EPA is considering two approaches to calculate offshore flaring emissions. The first, discussed above, would use
BOEM GEI EFs and the same AD as discussed in the above paragraph. The second would estimate offshore flared
gas volumes over the time series (such approach would be used with EFs from the second option for estimating
flaring emissions discussed in Section 4.1.1), by relying on both the historical activity data provided by MMS staff
(used in the current GHGI) and publicly available OGOR-B data. Details of this approach are discussed in Section
3.4.2, including considerations for two options to estimate the flared gas volumes (see Option A and Option B).
Emissions
Figure 12 and Figure 13 show the total CH4 emissions and C02 emissions, respectively, for the updates under
consideration for GOM federal water offshore production facilities, compared to the 2019 GHGI emissions (which
also solely represent GOM federal water emissions). The updates under consideration for the 2020 GHGI for GOM
federal water offshore facilities would result in a 2% increase in GOM federal water offshore production CH4
emissions for petroleum systems in year 2017 and an average increase of 44% over the 1990-2017 time series
(with most of the increase occurring over the 1990-2009 time frame). The updates under consideration would
result in a 91% decrease in GOM federal water offshore production CH4 emissions for natural gas systems in year
2017 and an average decrease of 29% over the 1990-2017 time series. Total CH4 GOM federal water offshore
production emissions would decrease by 39% for year 2017 and increase by 11% on average over the 1990-2017
time series for the updates under consideration compared to the 2019 GHGI.
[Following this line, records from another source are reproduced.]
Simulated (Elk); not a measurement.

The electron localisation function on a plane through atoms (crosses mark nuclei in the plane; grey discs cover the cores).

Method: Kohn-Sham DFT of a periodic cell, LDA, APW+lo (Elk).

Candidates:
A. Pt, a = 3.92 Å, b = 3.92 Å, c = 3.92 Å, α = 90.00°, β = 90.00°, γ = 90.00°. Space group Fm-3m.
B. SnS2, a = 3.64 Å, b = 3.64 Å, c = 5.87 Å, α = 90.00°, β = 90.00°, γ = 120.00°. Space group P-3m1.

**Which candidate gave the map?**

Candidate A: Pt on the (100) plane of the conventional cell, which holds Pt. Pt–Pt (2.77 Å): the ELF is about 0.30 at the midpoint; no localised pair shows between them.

The two approaches to estimate flaring emissions from GOM federal water production result in very different
estimates, with the approach that relies on BOEM GEI EFs generally leading to much higher C02 emissions. Using
the OGOR-B flaring volumes Option A approach under consideration (consistent with the current GHGI approach),
GOM federal waters offshore production total C02 emissions would increase by 6% for year 2017 and the annual
average over the 1990-2017 time series would not change. Using the BOEM GEI flaring EFs approach, GOM
federal waters offshore production total C02 emissions would decrease by 18% for year 2017 and increase by 72%
on average over the 1990-2017 time series.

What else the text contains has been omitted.